What inspired your vintage decor love?
Like many others in this business, my vintage decor love was inspired at an early age by my mom and grandma who shared their knowledge and love of antiques with me.
I grew up buying secondhand and wearing hand-me-downs out of necessity, not for fun. But, sometimes if my mom found a piece of beautiful crystal at a garage sale...boy, we felt fancy bringing it home to decorate the piano!
I was taught how to distinguish treasure from trash, paintings from prints, well-made wooden furniture from pressboard.
And I quickly learned that the older items were usually better quality, longer lasting, and therefore more valuable.
It didn’t take long before my eye could pick out “old” at a glance, within seconds of walking into a thrift store.
My mom and grandma valued porcelain china, so tastes have definitely changed since those years! But it was from them that I learned the basics of antique hunting and collecting.
I spent my teen years crafting clothing and purses out of thrift store buys, and when it came time to decorate my own apartment, I realized I could resell pieces I wasn’t in love with in order to finance buying things I truly loved.
And so with the rise of internet marketplaces, I finally opened my first online store in 2007.
How do you curate your shop? What design elements do you look for?
When I’m considering buying something for my shop, I ask one question: Would I have this item in my home?
In order to truly curate a branded collection, I have had to start leaving a lot behind!
Sometimes I know a piece is valuable, but if it doesn’t look good with everything else I have in the shop, I simply don’t buy it in order to keep the collection cohesive.
When I find vintage decor pieces from totally different sources and bring them together in one room and they look like they’ve lived together forever, that’s how I know I have curated well!
In general, I’m more likely to gather hand carved wood, etched brass, and a muted color palette.
There are always exceptions to the rule, though, like when I brought in a bright yellow sofa in the shape of a pair of hands!
Though it didn’t fit my typical style, I could still imagine that piece in an Italian apartment with marble accents and thick crown molding.
The mixing of styles that once would have been at odds definitely has a place in today’s interior design.
How often do you travel for your pieces? What’s the most interesting place or places you discovered a gem?
I have never traveled specifically on a buying trip, believe it or not!
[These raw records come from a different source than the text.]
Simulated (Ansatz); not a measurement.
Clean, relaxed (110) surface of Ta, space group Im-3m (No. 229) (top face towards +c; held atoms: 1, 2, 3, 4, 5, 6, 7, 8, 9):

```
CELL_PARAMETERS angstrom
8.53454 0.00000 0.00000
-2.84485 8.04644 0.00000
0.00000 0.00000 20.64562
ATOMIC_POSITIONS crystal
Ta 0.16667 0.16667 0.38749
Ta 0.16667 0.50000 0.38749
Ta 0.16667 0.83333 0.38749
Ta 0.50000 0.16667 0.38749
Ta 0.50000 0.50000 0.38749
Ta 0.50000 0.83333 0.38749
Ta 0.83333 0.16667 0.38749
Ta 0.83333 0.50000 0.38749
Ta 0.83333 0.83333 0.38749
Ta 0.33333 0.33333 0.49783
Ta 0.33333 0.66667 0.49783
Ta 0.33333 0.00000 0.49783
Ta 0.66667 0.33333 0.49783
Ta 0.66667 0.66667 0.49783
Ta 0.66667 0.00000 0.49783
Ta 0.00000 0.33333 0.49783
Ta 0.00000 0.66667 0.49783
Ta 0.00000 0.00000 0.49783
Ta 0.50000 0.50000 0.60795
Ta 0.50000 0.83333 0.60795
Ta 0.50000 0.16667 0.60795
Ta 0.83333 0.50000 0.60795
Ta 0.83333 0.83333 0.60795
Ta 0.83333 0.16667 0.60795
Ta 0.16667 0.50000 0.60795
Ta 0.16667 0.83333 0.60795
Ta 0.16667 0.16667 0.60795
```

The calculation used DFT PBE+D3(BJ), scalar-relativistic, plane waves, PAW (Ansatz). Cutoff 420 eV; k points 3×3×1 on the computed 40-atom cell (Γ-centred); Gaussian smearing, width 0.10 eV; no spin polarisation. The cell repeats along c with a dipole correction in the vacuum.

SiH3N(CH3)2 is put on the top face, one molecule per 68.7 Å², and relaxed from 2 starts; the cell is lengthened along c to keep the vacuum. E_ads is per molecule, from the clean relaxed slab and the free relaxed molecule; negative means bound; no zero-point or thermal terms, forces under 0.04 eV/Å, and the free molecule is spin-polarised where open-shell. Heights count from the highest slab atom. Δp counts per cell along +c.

I am a life-long traveler, so I’m just always going somewhere. A few times it has just so happened that I came across something perfect for the shop.
Of course, I knew that going to India I would likely find some incredible vintage decor pieces, and I did.
One day in Jodphur, I ended up cancelling other plans in order to spend the day getting floor cushions made out of some embroidered fabric. It all happened on-the-fly when I said I liked a piece of fabric, and before I knew it loads of embroidered fabric was being showcased to me.
I asked if they could make it into a cushion and they said, “give me 5 minutes” and it came back truly 5 minutes later, as a cushion. As they say, “Anything can happen in India!”
What is your personal design style? What’s your favorite room in your home?
My journey so far has been learning to let go of a lot of styles I’ve realized are NOT for me personally.
For example, at one time I might have thought my house would be 100% mid-century modern, but as I lived with different pieces, I realized I wasn’t into the space age or the kitsch, but I was into the clean line furniture.
When I married, we started collecting more Persian items for our home, and a perfect style came together that was minimal, warm, and mixed the ancient arts of the Middle East with modern European furniture (okay, actually a lot of IKEA haha).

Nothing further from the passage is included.